Home Office in the media

Task force to counter corruption and fraud

There is widespread coverage of the Government’s announcement of a new task force which will battle corruption and fraud.

The Home Secretary Sajid Javid and the Chancellor Philip Hammond will chair the task force that will work with senior figures in the financial sector to tackle economic crime, the Times reports.

The unit will cover a broad range of illegal activity which the Home Office estimates to be worth £14.4billion a year.

About £3.5million has been committed by the Home Office to investigate questionable activity via what are called “reformed suspicious activity reports.”

The Telegraph reports that almost half a million such reports were made last year according to the National Crime Agency.

Bankers and leading figures from the legal and financial industries will join a range of politicians on the Economic Crime Strategic Board.

Home Secretary Sajid Javid said:

We need to take action on all fronts to target the corrupt fraudsters who are lining their pockets with dirty money and living luxury lifestyles at the expense of law-abiding citizens.

“The Government is already investing millions in the fight against economic crime – but it is crucial we work closely with our financial sector partners to win this battle.

“These criminals threaten the UK’s reputation as a world-leading place to do business and we have a joint responsibility to stop them.

Calls for misogyny to be made a hate crime

The Times, Telegraph, Guardian and Sun all report that campaigners and MPs have written to police demanding that misogyny should be made a hate crime.

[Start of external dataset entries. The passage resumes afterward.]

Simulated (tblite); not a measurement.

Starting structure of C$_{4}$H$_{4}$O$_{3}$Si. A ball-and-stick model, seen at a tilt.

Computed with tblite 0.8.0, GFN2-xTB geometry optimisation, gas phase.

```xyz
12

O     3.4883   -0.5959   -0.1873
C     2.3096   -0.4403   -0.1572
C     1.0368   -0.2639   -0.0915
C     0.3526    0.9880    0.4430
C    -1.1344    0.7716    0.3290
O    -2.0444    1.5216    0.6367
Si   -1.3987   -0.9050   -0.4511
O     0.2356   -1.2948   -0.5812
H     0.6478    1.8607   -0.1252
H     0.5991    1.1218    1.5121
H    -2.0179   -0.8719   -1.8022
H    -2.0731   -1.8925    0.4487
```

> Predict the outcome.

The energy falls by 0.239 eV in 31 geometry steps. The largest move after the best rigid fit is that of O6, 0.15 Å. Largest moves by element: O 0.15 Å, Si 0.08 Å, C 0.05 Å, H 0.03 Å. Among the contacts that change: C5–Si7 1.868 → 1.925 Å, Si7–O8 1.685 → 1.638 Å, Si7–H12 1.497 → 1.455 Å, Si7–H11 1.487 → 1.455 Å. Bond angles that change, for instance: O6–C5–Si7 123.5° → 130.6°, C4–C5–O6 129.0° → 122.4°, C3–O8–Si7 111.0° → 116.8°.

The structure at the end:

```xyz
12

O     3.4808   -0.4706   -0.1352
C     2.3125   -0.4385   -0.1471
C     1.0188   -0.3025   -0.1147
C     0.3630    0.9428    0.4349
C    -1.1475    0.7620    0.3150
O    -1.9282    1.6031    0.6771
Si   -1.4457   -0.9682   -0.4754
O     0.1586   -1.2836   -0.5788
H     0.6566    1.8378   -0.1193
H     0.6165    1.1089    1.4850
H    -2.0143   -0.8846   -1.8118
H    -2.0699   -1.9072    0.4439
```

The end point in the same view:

The Guardian reports that signatories of the letter include MPs Stella Creasey, Jo Swinson and former Home Secretary Jacqui Smith. The paper says the letter calls on Metropolitan Police commissioner Cressida Dick to treat misogyny as a hate crime, following the disclosure that gender hate crime is at least as common as any other hate crime recorded by police.

The Telegraph reports that the letter was also signed by Nottinghamshire Police and Crime commissioner Paddy Tipping, who is calling for other police forces to follow Nottingham’s move to record misogyny as a hate crime, which the force has done since 2016.

The Times quotes Chief Constable Sara Thornton of the National Police Chiefs Council as saying that making misogyny a crime “cannot be prioritised when policing is so stretched”.

A Home Office spokesperson said:

As part of our Hate Crime Action Plan Refresh we have asked the Law Commission to undertake a review of current hate crime legislation, including whether additional protected characteristics such as gender should be added. The Law Commission will be undertaking a public consultation and we will consider the results of their report in due course.

Britain’s asylum policy

Britain is twice as likely as France to admit Iranians into the country as asylum seekers, the Express reports.

Home Office statistics show that 63% of those who applied were given asylum, discretionary leave or humanitarian protection.

Meanwhile, French officials accepted 37% of Iranian applications, the paper reports.

Lord Green, chairman of Migration Watch, is quoted in the article claiming the British system was “less stringent” than the French.

A Home Office spokesperson said:

The UK has a proud history of providing protection to those who need it, however, we are clear that those with no right to be in the UK should return home.

“Since the beginning of 2010 there have been over 345,000 voluntary or enforced returns and we will always seek to return people with no right to be in the UK.